Internships are a great way for companies to cultivate new talent and provide opportunities for potential recruitment. Internships can last anywhere from a week to a year. Most tend to be a few months, often over the summer, but longer internships can allow you to more fully assess an intern’s skills and potential long-term value to your organization.
Benefits of internships to employers:
- By evaluating how an intern performs in your workplace, you can assess whether that person would be a valuable permanent hire for your organization
- For the cost of providing training and supervision to interns, your organization can receive inexpensive labor and new perspectives
- Cultivating connections to your community through your internship program can strengthen your organization’s reputation
- An internship program with broad outreach can increase your organization’s diversity and inclusiveness
Benefits of internships to interns:
- Getting real-world experience in an industry or occupation more fully prepares them for their next education and career steps
- They may have access to experiences and leaders they may not have in a paid position
- Because they have an opportunity to show what they’re capable of in a workplace, interns may have an advantage applying for a position at that workplace
- They gain professional experience for their resume
- They get to establish networking contacts and potential ongoing mentor relationships
While internships can be paid or unpaid, be sure you’re familiar with the U.S. Department of Labor criteria used to determine whether an internship legally qualifies to be unpaid. This fact sheet from the U.S. Department of Wage and Hour Division helps clarify the rules. Also, if you work with interns under the age of 18, you need to be in compliance with child labor laws.

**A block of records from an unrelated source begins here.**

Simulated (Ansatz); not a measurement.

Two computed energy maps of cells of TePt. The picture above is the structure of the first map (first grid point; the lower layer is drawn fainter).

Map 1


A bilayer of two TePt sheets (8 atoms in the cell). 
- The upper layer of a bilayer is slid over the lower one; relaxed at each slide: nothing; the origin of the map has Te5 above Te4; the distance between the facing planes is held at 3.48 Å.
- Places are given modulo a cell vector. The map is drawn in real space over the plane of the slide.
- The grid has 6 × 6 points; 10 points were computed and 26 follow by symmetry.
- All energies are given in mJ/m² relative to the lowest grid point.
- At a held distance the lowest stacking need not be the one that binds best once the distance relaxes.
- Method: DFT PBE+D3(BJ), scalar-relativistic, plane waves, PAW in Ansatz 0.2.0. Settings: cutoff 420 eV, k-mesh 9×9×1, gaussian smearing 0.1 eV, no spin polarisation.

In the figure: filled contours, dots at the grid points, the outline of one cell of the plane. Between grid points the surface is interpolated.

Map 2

Clearly communicating the parameters for an internship will help your staff and interns have realistic expectations. Consult your legal counsel for detailed advice, but consider agreeing upon the following in writing before the internship begins:
- The intern’s work responsibilities
- What, if any, compensation will be offered for the internship position (pay, credit, other compensation?)
- The start and end dates of the internship, and the process for extending the internship if desired or necessary
- The intern’s supervisor and a schedule for ongoing check-ins if the intern and supervisor won’t be working together on a daily basis
- How the intern should raise concerns about harassment, exploitation or other issues
To find interns, check with local high schools, colleges and universities. Some offer internship credit. Some may allow you to recruit only for paid internships.